House Robber
Problem
You are a professional robber planning to rob houses along a street. Each house has a certain amount of money stashed, the only constraint stopping you from robbing each of them is that adjacent houses have security system connected and it will automatically contact the police if two adjacent houses were broken into on the same night.
Given a list of non-negative integers representing the amount of money of each house, determine the maximum amount of money you can rob tonight without alerting the police.
Solution
DP solution with O(n) spaces
public class Solution {
public int rob(int[] nums) {
if (nums == null || nums.length == 0) return 0;
int len = nums.length;
if (len < 2) return nums[0];
int[] dp = new int[len];
dp[0] = nums[0];
dp[1] = Math.max(nums[0], nums[1]);
for (int i = 2; i < len; i++) {
dp[i] = Math.max(dp[i-1], nums[i] + dp[i-2]);
}
return dp[len - 1];
}
}
Iterative solution using the same idea as DP. O(1) space though.
public class Solution {
public int rob(int[] nums) {
int rob = 0, noRob = 0;
for (int num : nums) {
int temp = noRob;
noRob = Math.max(rob, noRob);
rob = num + temp;
}
return Math.max(rob, noRob);
}
}
Analysis
This is the typical DP problem.
For DP solution, we have dp[i] to record the max profit of ith home.
Therefore, every time we update the dp[i], we just need to get max of robbing or not robbing the ith house.
If we decide to rob ith house, we know we cannot rob i-1 house, hence dp[i] = nums[i] + dp[i-2]
If we give up robbing the ith house, it is obvious that dp[i] = dp[i-1]

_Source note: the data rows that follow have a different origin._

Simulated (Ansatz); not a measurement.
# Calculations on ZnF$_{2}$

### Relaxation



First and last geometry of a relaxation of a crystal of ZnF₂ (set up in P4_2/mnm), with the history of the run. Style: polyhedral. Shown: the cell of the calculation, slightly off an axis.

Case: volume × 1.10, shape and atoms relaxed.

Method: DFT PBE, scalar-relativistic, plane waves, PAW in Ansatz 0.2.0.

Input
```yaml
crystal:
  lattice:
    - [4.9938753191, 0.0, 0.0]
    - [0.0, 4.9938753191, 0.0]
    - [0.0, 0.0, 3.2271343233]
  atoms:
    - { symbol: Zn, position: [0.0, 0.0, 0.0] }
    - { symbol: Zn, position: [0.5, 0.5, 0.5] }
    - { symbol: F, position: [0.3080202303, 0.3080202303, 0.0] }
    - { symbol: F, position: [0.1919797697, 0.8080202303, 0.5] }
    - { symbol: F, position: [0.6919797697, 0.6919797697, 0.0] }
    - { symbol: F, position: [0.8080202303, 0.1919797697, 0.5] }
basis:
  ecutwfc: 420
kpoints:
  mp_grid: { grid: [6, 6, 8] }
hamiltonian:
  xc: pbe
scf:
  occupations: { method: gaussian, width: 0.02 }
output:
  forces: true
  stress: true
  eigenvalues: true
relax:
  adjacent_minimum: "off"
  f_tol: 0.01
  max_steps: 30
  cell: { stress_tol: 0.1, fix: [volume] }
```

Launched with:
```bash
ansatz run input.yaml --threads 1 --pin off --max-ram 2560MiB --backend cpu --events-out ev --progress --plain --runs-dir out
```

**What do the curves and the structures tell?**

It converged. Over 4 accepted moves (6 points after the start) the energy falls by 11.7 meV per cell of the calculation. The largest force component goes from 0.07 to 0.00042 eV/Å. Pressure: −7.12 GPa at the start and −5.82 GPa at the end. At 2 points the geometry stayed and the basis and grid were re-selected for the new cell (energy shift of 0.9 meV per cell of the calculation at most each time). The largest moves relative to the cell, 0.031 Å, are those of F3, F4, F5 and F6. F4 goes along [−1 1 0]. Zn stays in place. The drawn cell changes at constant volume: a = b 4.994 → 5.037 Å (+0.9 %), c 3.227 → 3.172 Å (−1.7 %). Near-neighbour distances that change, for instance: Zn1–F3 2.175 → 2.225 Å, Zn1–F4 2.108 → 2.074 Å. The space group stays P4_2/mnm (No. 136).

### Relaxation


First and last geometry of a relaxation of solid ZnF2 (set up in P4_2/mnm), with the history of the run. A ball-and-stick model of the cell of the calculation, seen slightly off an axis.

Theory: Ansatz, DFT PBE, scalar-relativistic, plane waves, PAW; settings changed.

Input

At the end, we just return dp[len - 1]
To optimize this solution, we can use O(1) space instead of O(n) spaces, and we don't have to check nums == null || nums.length == 0
First we have rob and noRob variables to record current robbing situation
Then in loop, we first get a reference of noRob and update it by setting the max of rob and noRob
For rob, we simply add current num and reference of noRob (cause noRob has already changed, we must use original reference)
At the end, we return the max of rob and noRob